James Sant, R.A. (1820-1916)
James Sant, R.A. (1820-1916)

Portrait of Lillie Langtry

Details
James Sant, R.A. (1820-1916)
Portrait of Lillie Langtry
signed with the initials 'JS' (lower left)
oil on panel
12 x 9 in. (30.5 x 22.8 cm.)
Provenance
Commissioned by Albert Edward, Prince of Wales (later Edward VII), or given to him by the artist.
By descent to his daughter, Princess Louise, Duchess of Fife.
Mr and Mrs William Redford by 1961.
Exhibited
London, Christie, Manson & Woods, Loan Exhibition of Royal Gifts, 1961-2, no. 153 (as by John Singer Sargent).
London, Somerset House, Art Treasures, 1979, no. P42 (as by John Singer Sargent).
Brighton, Brighton Museum, Brighton Heritage Exhibition, 1984.

Lot Essay

Born on 13 October 1853, Lillie Langtry was the only daughter of William Corbet Le Breton, Dean of Jersey. Determined to escape her restricted surroundings, she contracted a loveless marriage with Edward Langty, the affluent friend of one of her brothers, in March 1874. The following year the couple settled in London, which had long been the focus of Lillie's ambitions, and in May 1876 she made a sensational entrance into society at a party given by Sir John and Lady Sebright in Lowndes Square. Overnight she was the talk of the town, invited everywhere, and regarded as an arbiter of fashion. 'Never...had such universal worship been paid to beauty', wrote the young artist Graham Robertson, one of her greatest admirers. 'The Langtry bonnet, the Langtry shoe, even the Langtry dress-improver, were widely stocked and as widely bought; photographs of Mrs Langtry papered London'. For three seasons she reigned supreme as a professional beauty, and it was an open secret that she was the Prince of Wales's mistress. The affair came to an end when she overstepped the mark and dropped a cube of ice down his back in a moment of high spirits at a fancy-dress ball. By this time she was also heavily in debt, her marriage was in ruins, and she was pregnant by another Royal lover, Prince Louis of Battenberg. These tribulations, however, did not overwhelm her. Faced with the necessity of making money, she decided to go on the stage, and she remained a successful if not brilliant actress for nearly thirty years. She became a naturalised American in 1887, and much of her later life was spent in the U.S.A.
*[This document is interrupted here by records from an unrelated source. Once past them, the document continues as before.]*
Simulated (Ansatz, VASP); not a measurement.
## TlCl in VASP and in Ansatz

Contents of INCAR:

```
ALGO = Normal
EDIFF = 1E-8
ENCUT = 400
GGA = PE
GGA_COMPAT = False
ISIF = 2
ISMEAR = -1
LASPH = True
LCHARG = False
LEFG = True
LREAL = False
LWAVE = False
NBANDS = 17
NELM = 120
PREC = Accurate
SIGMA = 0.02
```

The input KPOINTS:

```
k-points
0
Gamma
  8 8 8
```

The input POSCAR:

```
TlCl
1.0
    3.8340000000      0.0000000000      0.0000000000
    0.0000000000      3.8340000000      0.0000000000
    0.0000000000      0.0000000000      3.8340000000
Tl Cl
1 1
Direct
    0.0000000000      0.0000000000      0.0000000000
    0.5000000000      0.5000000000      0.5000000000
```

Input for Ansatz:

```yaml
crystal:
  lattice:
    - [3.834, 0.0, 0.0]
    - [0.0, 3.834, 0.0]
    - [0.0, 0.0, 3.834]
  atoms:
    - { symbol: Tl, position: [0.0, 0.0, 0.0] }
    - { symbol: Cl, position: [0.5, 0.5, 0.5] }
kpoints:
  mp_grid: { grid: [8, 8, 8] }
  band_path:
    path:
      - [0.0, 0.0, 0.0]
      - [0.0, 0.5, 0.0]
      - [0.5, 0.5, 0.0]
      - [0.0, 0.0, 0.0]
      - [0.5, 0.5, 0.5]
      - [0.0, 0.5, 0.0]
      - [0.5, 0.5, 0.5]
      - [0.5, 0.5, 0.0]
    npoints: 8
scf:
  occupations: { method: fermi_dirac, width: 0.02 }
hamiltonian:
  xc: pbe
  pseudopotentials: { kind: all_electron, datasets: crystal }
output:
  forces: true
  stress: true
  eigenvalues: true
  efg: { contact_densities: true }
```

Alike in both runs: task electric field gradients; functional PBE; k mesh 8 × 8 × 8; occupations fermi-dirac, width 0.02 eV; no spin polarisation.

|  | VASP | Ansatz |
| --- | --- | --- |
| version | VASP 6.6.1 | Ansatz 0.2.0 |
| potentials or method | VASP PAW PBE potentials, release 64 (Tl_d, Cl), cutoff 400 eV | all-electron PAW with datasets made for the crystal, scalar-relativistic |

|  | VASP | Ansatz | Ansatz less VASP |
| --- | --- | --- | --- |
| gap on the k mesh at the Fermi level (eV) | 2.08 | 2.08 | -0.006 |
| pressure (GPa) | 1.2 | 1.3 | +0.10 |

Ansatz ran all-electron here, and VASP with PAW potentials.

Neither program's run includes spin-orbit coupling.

The secret of Lillie Langtry's appeal lay in the classical regularity of her features, so in keeping with the approved taste of the day, 'Miss Langtry's admirable beauty; wrote Henry James, 'is quite of the antique, classical, formal, and...plastic order'. To Graham Robertson she was 'the Venus Annodomini, the modern Helen....Praxiteles, who had first conceived [such an ideal], should have returned to earth to carve it afresh'. Oscar Wilde, who was one of her staunchest friends, felt that beauty like hers was found 'only in the best Greek gems, on the silver coins of Syracuse, or among the marble fringes of the Parthenon frieze...Pure Greek it is, with the low grave forehead, the exquisitely arched brow, the noble chiselling of the mouth..., the supreme and splendid curve of the cheek, the augustly pillared throat which bears it all'.

Inevitably artists vied with one another to paint this miracle. Portraits by Poynter and Millais, a fellow native of Jersey with whom Lillie had a real rapport, appeared at the Royal Academy in 1878 (for the Millais, see the current exhibition at the National Portrait Gallery, no. 52). She also sat to Watts and Whistler, while Leighton, the arch-classicist, painted her as a bare-breasted nymph in his picture Idyll (1880-81), and Wilde's friend Frank Miles recorded her features obsessively in endless drawings. Graham Robertson asked her to sit, only to realise the impossibility of 'painting the lily'. 'I shall always', he wrote, 'regard that unpainted portrait of Mrs Langtry as my artistic masterpiece.'

The present picture was attributed until comparatively recently to John Singer Sargent, no doubt for no better reason than the 'JS' signature. The true artist is James Sant, one of the longest lived and most prolific of Victorian portraitists. Trained by John Varley and Sir Augustus Wall Callcott, he made his debut at the Royal Academy in 1840, and remained a regular contributor for no fewer than sixty-four years. He came to Queen Victoria's attention in the late 1860s, when she was looking for someone to paint children, a field in which he excelled, and in 1871 he succeeded Sir George Hayter as her Principal Painter, with repsonsibiltiy for carrying out state portraits. The results were not always to her liking, and in 1892 she expressly forbade him to paint any more. Nonetheless a number of his portraits both of the Queen and her family are in the Royal Collection.

The portrait of Lillie Langtry was probably commissioned by the Prince of Wales,although according to the catalogue of the Royal Gifts exhibition (1961), which still attributed it to Sargent, it was given to the Prince by the artist. In any event it must date from the later 1870s, that is to say a few years after Sant became the Queen's official portrait painter. Like Watts's portrait (Watts Gallery, Compton), the nymph in Leighton's Idyll, and many surviving photographs, it shows the sitter in profile in order that her classical features can be seen to full advantage. On the death of the Prince, now Edward VII, in 1910, the picture was inherited by his elder daughter, Princess Louise (1867-1931), who had married the Duke of Fife in 1889 and was created Princess Royal in 1905. Legend has it that she kept it hidden to avoid upsetting her mother, Queen Alexandra, although this may be apocryphal. The Queen had never displayed any animosity towards her husband's mistress; indeed she had gone out of her way to show her favour.